Re: Is it possible to read file head in each partition?

Posted by Fengyun RAO <ra...@gmail.com>.
It will certainly cause bad performance, since it reads the whole content
of a large file into one value, instead of splitting it into partitions.

Typically one file is 1 GB. Suppose we have 3 large files, in this way,
there would only be 3 key-value pairs, and thus 3 tasks at most.


2014-07-30 12:49 GMT+08:00 Hossein <fa...@gmail.com>:

> You can use SparkContext.wholeTextFile().
>
> Please note that the documentation suggests: "Small files are preferred,
> large file is also allowable, but may cause bad performance."
>
> --Hossein
>
>
> On Tue, Jul 29, 2014 at 9:21 PM, Nicholas Chammas <
> nicholas.chammas@gmail.com> wrote:
>
>> This is an interesting question. I’m curious to know as well how this
>> problem can be approached.
>>
>> Is there a way, perhaps, to ensure that each input file matching the glob
>> expression gets mapped to exactly one partition? Then you could probably
>> get what you want using RDD.mapPartitions().
>>
>> Nick
>> ​
>>
>>
>> On Wed, Jul 30, 2014 at 12:02 AM, Fengyun RAO <ra...@gmail.com>
>> wrote:
>>
>>> Hi, all
>>>
>>> We are migrating from mapreduce to spark, and encountered a problem.
>>>
>>> Our input files are IIS logs with file head. It's easy to get the file
>>> head if we process only one file, e.g.
>>>
>>> val lines = sc.textFile('hdfs://*/u_ex14073011.log')
>>> val head = lines.take(4)
>>>
>>> Then we can write our map method using this head.
>>>
>>> However, if we input multiple files, each of which may have a different
>>> file head, how can we get file head for each partition?
>>>
>>> It seems we have two options:
>>>
>>> 1. still use textFile() to get lines.
>>>
>>> Since each partition may have a different "head", we have to write
>>> mapPartitionsWithContext method. However we can't find a way to get the
>>> "head" for each partition.
>>>
>>> In our former mapreduce program, we could simply use
>>>
>>> Path path = ((FileSplit) context.getInputSplit()).getPath()
>>>
>>> but there seems no way in spark, since HadoopPartition which wraps
>>> InputSplit inside HadoopRDD is a private class.
>>>
>>> 2. use wholeTextFile() to get whole contents.
>>>
>>>  It's easy to get file head for each file, but according to the
>>> document, this API is better for small files.
>>>
>>>
>>> *Any suggestions on how to process these files with heads?*
>>>
>>
>>
>

Re: Is it possible to read file head in each partition?

Posted by Hossein <fa...@gmail.com>.
You can use SparkContext.wholeTextFile().

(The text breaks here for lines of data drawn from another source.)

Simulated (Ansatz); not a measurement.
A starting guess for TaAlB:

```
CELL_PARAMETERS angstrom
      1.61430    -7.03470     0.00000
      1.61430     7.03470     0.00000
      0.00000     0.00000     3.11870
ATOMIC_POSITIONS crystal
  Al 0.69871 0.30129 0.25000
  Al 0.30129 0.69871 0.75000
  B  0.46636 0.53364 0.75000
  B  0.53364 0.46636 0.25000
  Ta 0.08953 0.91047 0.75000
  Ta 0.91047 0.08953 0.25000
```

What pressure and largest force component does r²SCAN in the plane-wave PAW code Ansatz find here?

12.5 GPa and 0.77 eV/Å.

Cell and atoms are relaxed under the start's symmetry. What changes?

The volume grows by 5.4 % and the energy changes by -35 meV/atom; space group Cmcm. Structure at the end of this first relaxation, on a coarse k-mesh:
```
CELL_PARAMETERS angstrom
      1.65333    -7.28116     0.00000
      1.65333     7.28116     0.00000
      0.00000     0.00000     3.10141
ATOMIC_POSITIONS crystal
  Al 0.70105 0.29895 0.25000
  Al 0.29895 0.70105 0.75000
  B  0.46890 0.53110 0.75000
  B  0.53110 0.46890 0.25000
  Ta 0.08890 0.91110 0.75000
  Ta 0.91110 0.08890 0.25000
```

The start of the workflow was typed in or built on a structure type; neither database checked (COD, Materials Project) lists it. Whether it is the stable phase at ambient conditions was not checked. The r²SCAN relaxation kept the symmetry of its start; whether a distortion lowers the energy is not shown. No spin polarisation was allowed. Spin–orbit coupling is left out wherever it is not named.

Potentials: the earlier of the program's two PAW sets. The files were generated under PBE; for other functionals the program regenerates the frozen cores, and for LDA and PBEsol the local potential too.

Please note that the documentation suggests: "Small files are preferred,
large file is also allowable, but may cause bad performance."

--Hossein


On Tue, Jul 29, 2014 at 9:21 PM, Nicholas Chammas <
nicholas.chammas@gmail.com> wrote:

> This is an interesting question. I’m curious to know as well how this
> problem can be approached.
>
> Is there a way, perhaps, to ensure that each input file matching the glob
> expression gets mapped to exactly one partition? Then you could probably
> get what you want using RDD.mapPartitions().
>
> Nick
> ​
>
>
> On Wed, Jul 30, 2014 at 12:02 AM, Fengyun RAO <ra...@gmail.com>
> wrote:
>
>> Hi, all
>>
>> We are migrating from mapreduce to spark, and encountered a problem.
>>
>> Our input files are IIS logs with file head. It's easy to get the file
>> head if we process only one file, e.g.
>>
>> val lines = sc.textFile('hdfs://*/u_ex14073011.log')
>> val head = lines.take(4)
>>
>> Then we can write our map method using this head.
>>
>> However, if we input multiple files, each of which may have a different
>> file head, how can we get file head for each partition?
>>
>> It seems we have two options:
>>
>> 1. still use textFile() to get lines.
>>
>> Since each partition may have a different "head", we have to write
>> mapPartitionsWithContext method. However we can't find a way to get the
>> "head" for each partition.
>>
>> In our former mapreduce program, we could simply use
>>
>> Path path = ((FileSplit) context.getInputSplit()).getPath()
>>
>> but there seems no way in spark, since HadoopPartition which wraps
>> InputSplit inside HadoopRDD is a private class.
>>
>> 2. use wholeTextFile() to get whole contents.
>>
>>  It's easy to get file head for each file, but according to the document,
>> this API is better for small files.
>>
>>
>> *Any suggestions on how to process these files with heads?*
>>
>
>

Re: Is it possible to read file head in each partition?

Posted by Nicholas Chammas <ni...@gmail.com>.
This is an interesting question. I’m curious to know as well how this
problem can be approached.

Is there a way, perhaps, to ensure that each input file matching the glob
expression gets mapped to exactly one partition? Then you could probably
get what you want using RDD.mapPartitions().

Nick
​


On Wed, Jul 30, 2014 at 12:02 AM, Fengyun RAO <ra...@gmail.com> wrote:

> Hi, all
>
> We are migrating from mapreduce to spark, and encountered a problem.
>
> Our input files are IIS logs with file head. It's easy to get the file
> head if we process only one file, e.g.
>
> val lines = sc.textFile('hdfs://*/u_ex14073011.log')
> val head = lines.take(4)
>
> Then we can write our map method using this head.
>
> However, if we input multiple files, each of which may have a different
> file head, how can we get file head for each partition?
>
> It seems we have two options:
>
> 1. still use textFile() to get lines.
>
> Since each partition may have a different "head", we have to write
> mapPartitionsWithContext method. However we can't find a way to get the
> "head" for each partition.
>
> In our former mapreduce program, we could simply use
>
> Path path = ((FileSplit) context.getInputSplit()).getPath()
>
> but there seems no way in spark, since HadoopPartition which wraps
> InputSplit inside HadoopRDD is a private class.
>
> 2. use wholeTextFile() to get whole contents.
>
>  It's easy to get file head for each file, but according to the document,
> this API is better for small files.
>
>
> *Any suggestions on how to process these files with heads?*
>